High Pleading Standard Imposed by Federal Circuit for False Marking Claims

by: Joseph R. Carnicella, intellectual property associate with Picadio Sneath Miller & Norton, P.C.

In In Re BP Lubricants USA Inc., No. 960, 2011 U.S. App. LEXIS 5015 (Fed. Cir. March 15, 2011), BP Lubricants USA Inc. filed a petition for a writ of mandamus after the Northern District of Illinois denied BP’s motion to dismiss a complaint filed by a patent attorney as a qui tam relator on behalf of the United States pursuant to 35 U.S.C. § 292.  The complaint alleged generally that BP falsely marked products as covered by a patent that expired in 2005.  The district court relied on Exergen Corp. v. Wal-Mart Stores, Inc. and determined that the complaint alleged circumstances with enough particularity regarding the intent to deceive to satisfy Rule 9(b).

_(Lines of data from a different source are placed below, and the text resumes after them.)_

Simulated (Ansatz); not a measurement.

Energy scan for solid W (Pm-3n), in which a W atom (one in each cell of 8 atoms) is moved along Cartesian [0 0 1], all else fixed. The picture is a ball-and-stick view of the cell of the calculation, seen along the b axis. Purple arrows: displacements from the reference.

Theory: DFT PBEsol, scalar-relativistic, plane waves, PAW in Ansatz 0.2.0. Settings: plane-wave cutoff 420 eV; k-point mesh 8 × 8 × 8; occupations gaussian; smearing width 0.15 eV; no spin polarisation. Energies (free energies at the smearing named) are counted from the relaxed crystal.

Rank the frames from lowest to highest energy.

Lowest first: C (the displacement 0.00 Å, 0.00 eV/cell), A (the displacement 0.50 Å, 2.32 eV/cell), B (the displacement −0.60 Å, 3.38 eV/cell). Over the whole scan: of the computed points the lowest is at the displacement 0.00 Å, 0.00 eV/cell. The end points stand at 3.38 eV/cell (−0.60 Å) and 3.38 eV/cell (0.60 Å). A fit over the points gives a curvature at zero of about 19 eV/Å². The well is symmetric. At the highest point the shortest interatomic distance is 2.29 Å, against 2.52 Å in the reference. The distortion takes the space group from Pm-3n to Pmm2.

In its petition, BP asserted that the complaint lacked sufficient facts for a court to reasonably infer that BP knew its patent had expired when it was marking its products.  The Federal Circuit concluded that false marking claims should be treated analogously to actions brought under the False Claims Act and held that “Rule 9(b)’s particularity requirement applies to false marking claims and that a complaint alleging false marking is insufficient when it only asserts conclusory allegations that a defendant is a ‘sophisticated company’ and ‘knew or should have known’ that the patent expired.”